WASHINGTON - Islamist politician Mohamed Morsi will be sworn in Saturday as Egypt's president - the result of a democratic election after a popular uprising toppled long time ruler Hosni Mubarak last year.

Thousands celebrated Mohamed Morsi's victory in Tahrir Square last Sunday - the same square where 18 months ago Egyptians demanded the departure of then-president Hosni Mubarak .

David Schenker is with the Washington Institute for Near East Policy. He says Egyptians can be commended for holding free and fair elections, but the hard work starts now.

“You still have, by the way, the military, which stands above politics and above accountability to elected officials in the country," said Schenker.

Schenker says this power shift could affect relations with the United States.

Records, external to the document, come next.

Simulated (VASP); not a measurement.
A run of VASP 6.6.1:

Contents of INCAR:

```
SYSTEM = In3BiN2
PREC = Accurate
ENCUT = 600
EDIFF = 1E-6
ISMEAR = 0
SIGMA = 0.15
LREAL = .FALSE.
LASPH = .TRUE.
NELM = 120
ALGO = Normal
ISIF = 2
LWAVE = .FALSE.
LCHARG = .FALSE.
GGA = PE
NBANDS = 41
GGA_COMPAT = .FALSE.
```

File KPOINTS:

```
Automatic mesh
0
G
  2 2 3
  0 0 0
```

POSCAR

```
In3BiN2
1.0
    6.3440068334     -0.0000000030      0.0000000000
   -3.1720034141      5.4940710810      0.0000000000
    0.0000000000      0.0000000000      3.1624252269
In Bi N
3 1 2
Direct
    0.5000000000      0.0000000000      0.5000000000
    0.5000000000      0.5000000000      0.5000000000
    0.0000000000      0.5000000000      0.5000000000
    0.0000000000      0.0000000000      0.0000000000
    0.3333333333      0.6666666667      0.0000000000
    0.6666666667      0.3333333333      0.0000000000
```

“The U.S. government is going to have to give the Morsi government time to get in place its policies and we’ll set our policies accordingly," he said. "We give Egypt $1.5 billion a year. We’ll want to continue it, but I don’t think Congress is going to give the new government a free pass indefinitely.”

One Western concern is the rights of women, as once-banned Islamist parties gain more power.

But a recent Gallup survey in Egypt, Tunisia, Syria, Libya and Yemen found that Arab women are as likely as Arab men to favor Sharia law as a source of legislation. Dalia Mogahed is the executive director of the Center for Muslim Studies at Gallup.

“The percentage of women and men who see no role of Sharia is quite small. It ranges from only 1-2 percent in Egypt and Yemen, and 10 percent in Tunisia, which obviously means that a vast majority across the region see a role for Sharia to varying degrees," said Mogahed. "In Tunisia most people want it as a source but not the only source. In Egypt it’s about half and half.”

Adel Iskander is with the Center for Contemporary Arab Studies at Georgetown University:

“To a large extent, political Islam is playing an instrumental part because it’s filling a void, void of pan-era politics or nationalist politics," said Iskander. "They are incredibly successful across the board and extremely organized.”

And he says the U.S. is taking notice.

“It seems like the U.S. government has begun making public overtures, that whatever democracies will bring is going to be acceptable to the U.S. so long as mutual interests and mutual sovereignty are respected. I think it’s a major shift for America foreign policy in the region as well," he said.

Another big change - what's expected of the region's newest leaders.

“Whether it’s in Tunisia with Ennahda or Muslim Brotherhood in Egypt or similar factions in Libya and elsewhere, unless they are able to deliver on what is functionally important for the average citizen, they are not going to be contenders for very long," said Iskander.

In his congratulatory call to Mohamed Morsi, President Barack Obama said the U.S. will continue to support Egypt’s transition to democracy and stand by the Egyptian people as they fulfill the promise of their revolution.